Updated on October 25, 2019
Updated on October 25, 2019
By Robin Huffman, Safina Center Fellow
The other day, a friend and I were discussing music, and how essential the spaces between the notes are to a holistic experience of a piece. It’s the counterpoint and contrast of the notes and the silent spaces that makes the music.
And true of a life. For me, I discovered that leaving the corporate world for art and primate conservation, spending a third of my time in Africa with primates, created those spaces between the notes and offered a fullness to my life.
In doing so, I also found that contrast can equal gratitude. Contrast is a powerful thing. Change of scenery intensifies experiences. It’s why city dwellers have a place in the mountains or at the shore. It’s why we take vacations to places that look nothing like where we just came from, and have hobbies markedly different from our jobs.

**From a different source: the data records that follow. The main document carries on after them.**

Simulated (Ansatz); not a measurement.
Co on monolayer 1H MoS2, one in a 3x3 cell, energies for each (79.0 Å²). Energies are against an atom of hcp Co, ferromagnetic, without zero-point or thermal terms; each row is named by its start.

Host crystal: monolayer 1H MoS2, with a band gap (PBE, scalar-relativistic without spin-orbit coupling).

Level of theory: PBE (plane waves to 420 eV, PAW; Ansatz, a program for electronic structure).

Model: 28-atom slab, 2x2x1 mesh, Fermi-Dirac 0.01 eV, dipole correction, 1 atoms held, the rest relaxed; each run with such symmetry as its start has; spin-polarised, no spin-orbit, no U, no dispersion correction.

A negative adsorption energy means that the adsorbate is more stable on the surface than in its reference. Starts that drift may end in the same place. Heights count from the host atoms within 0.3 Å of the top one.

These contrasts are like the intervals, the spaces between notes, that make the notes themselves all the more incandescent and meaningful.
I appreciate everything more and have heightened awareness of my surroundings, which in turn magically expands my sense of time. This formula I’ve stumbled upon allows me to live in gratitude much of the time. A quote I once read comes to mind, “if everything we had were taken away from us and then given back…we’d think ourselves the luckiest person on earth.”
In my two worlds:
I’m grateful for city life where every cuisine in the world is at my fingertips.
But I’m also grateful for a single morsel of cheese and a baguette that doesn’t have ants in it.
I’m grateful for being connected with the world through technology.
I’m grateful when I’m not.
I’m grateful for a glamorous evening on the town.
I’m grateful for a secluded evening at the primate sanctuary in the African rainforest, which allows me to be completely present…especially if I’m caring for an orphaned monkey baby.
I’m even grateful for washing machines, though I also relish doing my laundry in a bucket, sitting low on a stool, scrubbing away while greeting my fellow sanctuary workers, building my biceps wringing out the clothes, then arranging them strategically on the line to optimize drying (because tumba flies lay eggs on damp clothes, which become maggots growing under our skin, that we then must extract).
With fewer distractions at the primate sanctuary, I reflect more.
On one occasion, in this grateful frame of mind, while walking along the rust-colored dirt path at the primate sanctuary, I had an insight. It occurred to me that an urban corporate lifestyle envelops us in human-made environments—in a car, office building or home, what we stand, sit, work and recline on. Manufactured walls, lighting from factory fixtures with calibrated spectrums and uniformity. The sounds—city mechanical noises vs the jungle’s organic musicality.
And then a lovely thing happened. I suddenly disappeared, absorbed by the jungle. I’d simply become an element of the flora and fauna that populates it. No less and certainly no more. An organism that took in and expelled gasses, absorbed sunlight and humidity. Living and dying just like every plant and creature around me. It was a humbling experience and a beautiful one.
I love both worlds, and am grateful for them. And you? What are you grateful for?